Chobani plans frozen product, non-Greek yogurts
The Greek yogurt manufacturer opened a new plant in Idaho today.
Chobani held the official opening today of what it calls the world's largest yogurt manufacturing facility (photo, above). The nearly 1 million-square-foot plant in Twin Falls, Idaho, was completed in 326 days. Groundbreaking was held in December 2011 (photo below) and construction began in January 2012.
In a conference call with reporters today, Chobani executives Kyle O'Brien, Stephen Dean and Tim Seaton talked about new products the plant is manufacturing and that will be available in 2013. The capabilities at the plant allow for the manufacturing of products with texture, such as nuts and coconut pieces.

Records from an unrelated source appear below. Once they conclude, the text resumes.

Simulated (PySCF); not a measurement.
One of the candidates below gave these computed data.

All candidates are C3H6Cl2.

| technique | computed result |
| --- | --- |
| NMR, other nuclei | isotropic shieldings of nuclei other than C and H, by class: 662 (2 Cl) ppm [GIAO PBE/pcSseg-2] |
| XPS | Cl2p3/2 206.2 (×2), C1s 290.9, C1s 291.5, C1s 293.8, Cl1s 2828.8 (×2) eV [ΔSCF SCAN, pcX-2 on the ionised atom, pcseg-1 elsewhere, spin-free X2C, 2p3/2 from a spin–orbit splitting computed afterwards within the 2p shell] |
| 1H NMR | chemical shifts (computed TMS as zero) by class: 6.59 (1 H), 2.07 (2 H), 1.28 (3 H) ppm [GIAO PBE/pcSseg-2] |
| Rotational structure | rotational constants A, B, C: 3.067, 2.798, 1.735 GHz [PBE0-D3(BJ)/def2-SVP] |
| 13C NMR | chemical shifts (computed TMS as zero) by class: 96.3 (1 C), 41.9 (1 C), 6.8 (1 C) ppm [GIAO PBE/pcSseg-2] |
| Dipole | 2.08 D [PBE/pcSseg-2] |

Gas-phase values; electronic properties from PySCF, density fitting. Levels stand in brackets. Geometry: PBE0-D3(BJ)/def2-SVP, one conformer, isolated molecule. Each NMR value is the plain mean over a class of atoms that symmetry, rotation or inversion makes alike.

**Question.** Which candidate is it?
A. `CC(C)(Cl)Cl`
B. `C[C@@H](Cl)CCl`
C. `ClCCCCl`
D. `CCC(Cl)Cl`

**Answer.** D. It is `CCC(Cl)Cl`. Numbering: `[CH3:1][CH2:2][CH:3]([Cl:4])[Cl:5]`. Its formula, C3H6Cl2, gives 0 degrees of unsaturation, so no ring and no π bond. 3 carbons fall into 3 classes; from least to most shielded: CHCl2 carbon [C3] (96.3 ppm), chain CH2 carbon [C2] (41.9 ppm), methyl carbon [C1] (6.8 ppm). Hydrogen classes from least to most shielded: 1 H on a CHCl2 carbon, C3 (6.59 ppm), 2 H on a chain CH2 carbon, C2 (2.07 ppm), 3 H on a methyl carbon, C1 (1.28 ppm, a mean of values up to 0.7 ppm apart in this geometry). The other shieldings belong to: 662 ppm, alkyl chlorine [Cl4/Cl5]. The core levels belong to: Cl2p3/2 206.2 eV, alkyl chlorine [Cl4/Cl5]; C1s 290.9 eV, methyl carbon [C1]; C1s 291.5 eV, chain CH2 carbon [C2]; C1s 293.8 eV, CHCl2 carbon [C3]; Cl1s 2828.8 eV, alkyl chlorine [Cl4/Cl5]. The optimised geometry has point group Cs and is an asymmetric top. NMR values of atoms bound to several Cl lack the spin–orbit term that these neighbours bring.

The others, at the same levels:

Among these products are 5-pound and 25-pound pails for foodservice accounts. Dean, the vice president of sales for foodservice, said the large formats are the result of requests from customers. Chobani wants its products to be used as an ingredient in recipes. He added that a test kitchen in Charlotte, N.C., is developing recipes using Greek yogurt.
New products for 2013 include Bite, positioned as a snack (instead of a breakfast food). Flavors include fig with orange zest and dark chocolate chip with raspberry. Flip, sold in 5.3-ounce packages, is a yogurt with mix-in inclusions. An example is Key Lime Crumble. Chobani will introduce a pear-flavored Greek yogurt in its 6-ounce cups as well as a banana flavor next year, as well. Research and development is sometimes no more complicated than walking the produce department of a grocery store and seeing what shoppers are buying, the Chobani executives said.
In response to a question from Dairy Foods, O'Brien said Chobani will develop non-Greek-style yogurt products and a frozen Greek yogurt product. The company is looking for "great ideas outside of Greek yogurt," he said.
When Chobani sought a location for a new plant, the criteria included available of milk, water, water treatment and power. Dairy Farmers of America is supplying the milk. The plant cost $450 million and it will have an estimated $1.3 billion economic impact on the region. The plant is using form-fill-seal packaging technology, and Chobani will be converting 3.5-ounce cups of Chobani Champions to the FFS line.